It is hard to see how life that you wish to end gives life meaning in a way you would care about. In fact, if this condition of desire for termination remains possible (i.e., the possibility never closes), given an infinite amount of time there will be an infinite period in which one will want to die but cannot. This is because a percentage of the infinite is still infinite, and if despair is a possibility that never closes one will experience such despair for at least a percent of this infinite period of time.

Let’s look at the second alternative: immortal life with the option of choosing termination (it doesn’t necessarily have to be suicide; it could simply be the decision to become mortal). The option of termination, to be an option, must mean that it is both logically and empirically possible to exercise the option. In other words, the termination option must be possible at all times (or put another way, a possibility that never closes). Immortality, as noted above, means existing through an infinite period of time. Whatever remains openly possible throughout such a period of time is certain to occur. Therefore, termination is certain. Such “immortality” is actually illusory because the termination option, given enough time, will be exercised. Hence immortality with the termination option does not offer us deliverance from death. If life is meaningless because of death, this version of immortality is no cure because it too must end in death.

Thus personal immortality poses this dilemma: without the termination option, we will face infinite periods of time when we will wish we could terminate our immortality; with the termination option, we will eventually and inevitably face a period when we will exercise the termination option and thus put the lie to our supposed immortality.

You may say the dilemma is false because I have ignored another version of immortality: eternal bliss. Eternal bliss is a kind of immortality where you will always be happy and want life to never end. In other words, under this version suicide or the desire to be mortal again are impossible.

The problem with this version is that, despite its abstract appeal, it’s not clear what it actually could mean. Take your most pleasurable or blissful moment–maybe it is sensual, intellectual, aesthetic, spiritual, whatever. Imagine that moment being extended forever. Experiencing the same moment forever in a very real way will mean that you, as you, will have ceased to exist. A stuck record playing the same sound over and over plays no melody. A note in a melody has sense or meaning only in the context of the other notes in a musical composition. Any single moment of bliss or pleasure can only be truly valued in the context of other moments which make up a life. The simple experience of pleasure or bliss extended forever has no context. The moment may be forever, but the “you” would no longer be you. In any meaningful sense, you will have ceased to exist.

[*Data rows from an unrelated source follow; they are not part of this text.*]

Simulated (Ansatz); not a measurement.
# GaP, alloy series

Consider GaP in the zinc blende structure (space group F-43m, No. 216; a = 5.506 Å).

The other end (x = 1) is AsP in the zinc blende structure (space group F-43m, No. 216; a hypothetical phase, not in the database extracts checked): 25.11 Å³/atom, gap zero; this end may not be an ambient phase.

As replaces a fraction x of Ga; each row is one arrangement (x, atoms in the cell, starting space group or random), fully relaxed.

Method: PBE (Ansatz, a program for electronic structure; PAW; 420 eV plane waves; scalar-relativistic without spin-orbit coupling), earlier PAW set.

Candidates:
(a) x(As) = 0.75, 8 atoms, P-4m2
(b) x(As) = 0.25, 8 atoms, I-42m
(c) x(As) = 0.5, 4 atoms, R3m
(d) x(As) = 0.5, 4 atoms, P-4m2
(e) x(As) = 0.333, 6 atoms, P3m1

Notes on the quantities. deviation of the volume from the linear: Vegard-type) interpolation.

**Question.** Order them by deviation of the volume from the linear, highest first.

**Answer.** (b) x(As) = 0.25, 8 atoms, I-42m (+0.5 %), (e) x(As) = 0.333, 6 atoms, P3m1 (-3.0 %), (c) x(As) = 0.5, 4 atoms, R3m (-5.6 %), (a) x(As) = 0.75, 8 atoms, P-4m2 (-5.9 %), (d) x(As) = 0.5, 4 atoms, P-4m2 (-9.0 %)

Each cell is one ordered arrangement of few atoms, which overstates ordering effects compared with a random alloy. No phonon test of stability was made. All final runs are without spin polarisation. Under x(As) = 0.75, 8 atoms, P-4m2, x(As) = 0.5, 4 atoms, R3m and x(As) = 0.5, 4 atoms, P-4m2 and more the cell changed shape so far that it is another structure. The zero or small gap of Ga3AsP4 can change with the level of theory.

Even if the moments of bliss are placed in the context of a life, it still is not enough if the number of blissful moments is finite in the context of an infinite life. Take this thought experiment. Imagine that you have had a wonderful life. When you die your life will start over and be played out exactly the same. From your perspective, even if this life is repeated an infinite number of times, it is only one life. Playing it over and over forever does not extend your life any more than reading the same book twice means you have read two books or that you have doubled the length of the book. Your life still remains a single, finite life. To the extent that the blissful moments are finite, in an infinite period of time eventually they will become repetitious like a musical composition played over and over.

You may respond that there is another possible version of eternal bliss in which you will have an infinite number of different blissful experiences. You don’t live the same blissful life or moments over again; you live forever with new blissful experiences. The problem with this response is that it is not clear what this version means or, whether it is coherent. It is unclear if it is even possible that there could be an infinite number of different blissful experiences. For example, assuming that bliss is based upon neurological combinations in the brain (or a number of mental combinations in a finite mind), there must be a finite number of such combinations. Eventually the experiences must become repetitive. And in eternity the repetition must be infinite.

Moreover, either you will remember these experiences or you will not. To the extent you do not, it will be like not having them in the first place. (Such forgetfulness would be subject to the same claim as to why death makes life meaningless.) To the extent your mind expands to remember them, in an infinite period of time you will have gone through so many changes that it will eventually be difficult to say that you remain you. “You” will be more like a line of descendants instead of a single individual. Again immortality proves illusory because either your memories or you, as you, eventually will fade away.

Even assuming no forgetfulness and an unbounded capacity to absorb new experiences, each experience will become a diminishing percent of an infinitely expanding circle of experience. Over time, each experience becomes less significant, literally to an infinitesimal degree. If each experience becomes infinitesimal, how can each experience retain much meaning? If death makes a normal life of seventy or eighty years meaningless, how meaningful will those same seventy or eighty years be as an infinitesimal point in an eternity of experience? (Seventy years out of a thousand seems somewhat inconsequential, out of a million, billion, trillion–virtually nonexistent.)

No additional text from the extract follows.